What actually happens when we go to the theater and watch the latest science fiction movie? To tell you the truth, it’s been my experience even when I just view the trailer to some of these new very high tech movies such as the latest “Transformers” film or the offerings of more “Spiderman”, “X-Men” sequels that my senses tend to get overloaded with the very loud sound in the theater and the ultra-dramatic visuals that my eyes are treated to from the makers of these blockbuster films.
That doesn’t bother me all that much. I’ve learned to tune out, slightly, all of the sensual stimulation coming to me as I’m seated in the theater so that I can avoid being overstimulated.
Whenever I go see a movie, one, I make sure I go on Tuesday night so that I can take advantage of the $4.00 deal. Anything to take the bite out of what could be serious hit to my wallet. Two, I definitely get a box of popcorn and a cold drink. The cheapest popcorn and smallest drink are usually exhausted by the end of the trailers. My reasons for doing this is to ensure that at least my taste senses thoroughly enjoy themselves while my eyes and ears are subjected to a barrage of punishment and abuse.

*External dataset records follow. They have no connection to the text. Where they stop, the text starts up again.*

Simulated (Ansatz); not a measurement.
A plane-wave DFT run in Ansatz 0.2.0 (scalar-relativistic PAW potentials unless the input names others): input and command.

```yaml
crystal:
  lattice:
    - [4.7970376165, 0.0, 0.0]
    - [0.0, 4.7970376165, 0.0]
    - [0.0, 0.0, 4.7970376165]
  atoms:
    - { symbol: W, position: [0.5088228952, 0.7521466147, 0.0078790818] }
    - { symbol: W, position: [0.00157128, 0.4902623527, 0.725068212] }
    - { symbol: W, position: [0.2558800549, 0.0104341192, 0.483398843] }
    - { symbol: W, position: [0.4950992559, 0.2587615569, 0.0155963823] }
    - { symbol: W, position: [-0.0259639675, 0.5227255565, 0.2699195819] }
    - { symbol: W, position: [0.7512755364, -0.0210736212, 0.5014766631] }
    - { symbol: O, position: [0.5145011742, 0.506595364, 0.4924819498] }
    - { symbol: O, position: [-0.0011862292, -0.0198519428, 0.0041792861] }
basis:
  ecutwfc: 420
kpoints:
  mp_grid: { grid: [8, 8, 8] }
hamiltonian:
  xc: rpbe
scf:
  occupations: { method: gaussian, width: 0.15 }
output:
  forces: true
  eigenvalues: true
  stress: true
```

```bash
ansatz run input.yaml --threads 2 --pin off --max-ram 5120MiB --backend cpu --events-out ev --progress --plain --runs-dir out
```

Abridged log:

But, how could I consider any moment spent at a movie theater to be anything but an enjoyable experience, you might ask. Precisely for this reason: I abhor having my emotions manipulated by film media even when its supposedly a night out for fun.
This might be a little confusing to you so let me explain.
As far as I’m concerned, whether I’m watching television or a film at the movie theater, what I am watching, technically is not real. Now, I’ve gone into what I mean about this to a certain degree with other examples but it still holds true here. In much the same way as we can not trust any of our five physical senses to actually depict what is true to us from reaching out into the world around us through them, we had better realize that this is the case with every single solitary experience that we have in this world we are living in. How can we? Every piece of physical thing we are witnessing at this moment, whether its a tree, a television or a train, also exists on a very microscopic level. And at that eternally microscopic level all of the atoms making up those molecules of that matter have so much space between them that most of what makes up matter is empty space.
Principally speaking, and from a strictly objective viewpoint of reality, nothing exists independently of you outside where you are viewing it from. It can’t. That’s empirically proven and you can skirt around it and pleasantly deny that fact but when it comes down to it you might as well accept it because you cannot escape it.
Well, the purpose of my article isn’t to annoy you with such unforgiving facts as this. I mention this only as a means with which to make a point.
Therefore, based upon what I’ve said, the movie being projected upon the screen in the theater is nothing for you to be taking seriously. Granted, you may choose to enjoy this splendid entertainment being fed to you if you please. I will not take that away from you. What I would like to impress upon you is the reason why I would rather not have my senses overstimulated by whats on the screen at any given time.
Rather than being at the affect of any given movie that I happen to watch in the theater or on the television, I always like to make sure that I’m having some sort of give and take going on in my thoughts when I engage in watching a movie. To my girlfriend’s chagrin I sometimes slip into making running comments about whats going on in the movie at any given time. Its purely a defensive measure for fear of being too overly stimulated by the film. Then, like, I’m waking up in the middle of the night from nightmares about the horror picture I just saw.
What tends to help me avoid all of that nonsense is that I do not take what I witness on the screen of a theater or the television seriously. It’s entertainment, make believe, a specter….NOT REALLY THERE. And if its not real then how or why should I take it seriously? And if I am not taking it seriously then it remains as it is, a form of entertainment and nothing else. The movie begins, the credits and soundtrack prepare you for what comes next, the plot of the movie unfolds, characters are introduced, developed, tension is created and alleviated and the unexpected or expected ending is unveiled, the scene fades, the credits roll once again and we leave and go home.
And for all intents and purposes, you probably got what you paid for…..but all that you experienced was ENTERTAINMENT and nothing else.
You might have experienced some scary moments in that horror film. You might have cried a few times during that emotionally packed romantic scene or when the character you identified with experienced some traumatic loss. There probably were some cliff-hangar scenes which took you breath away but you came out of the theater unscathed, didn’t you? The movie ended and you’re pretty much the same as when you went in. Except for the fact that now you have been clearly very emotionally impacted by this film which you choose to release yourself from by discussing it with the person you shared the viewing of the movie with. It was all very interesting but now it is over.
What I’m trying to get at is simply this. Why not, instead of being at the affect of life all of the time which is often hard not to do, why not instead, choose to be an observer at least initially, to a small degree to begin with? In this way you are not experiencing your life subjectively but from an objective viewpoint.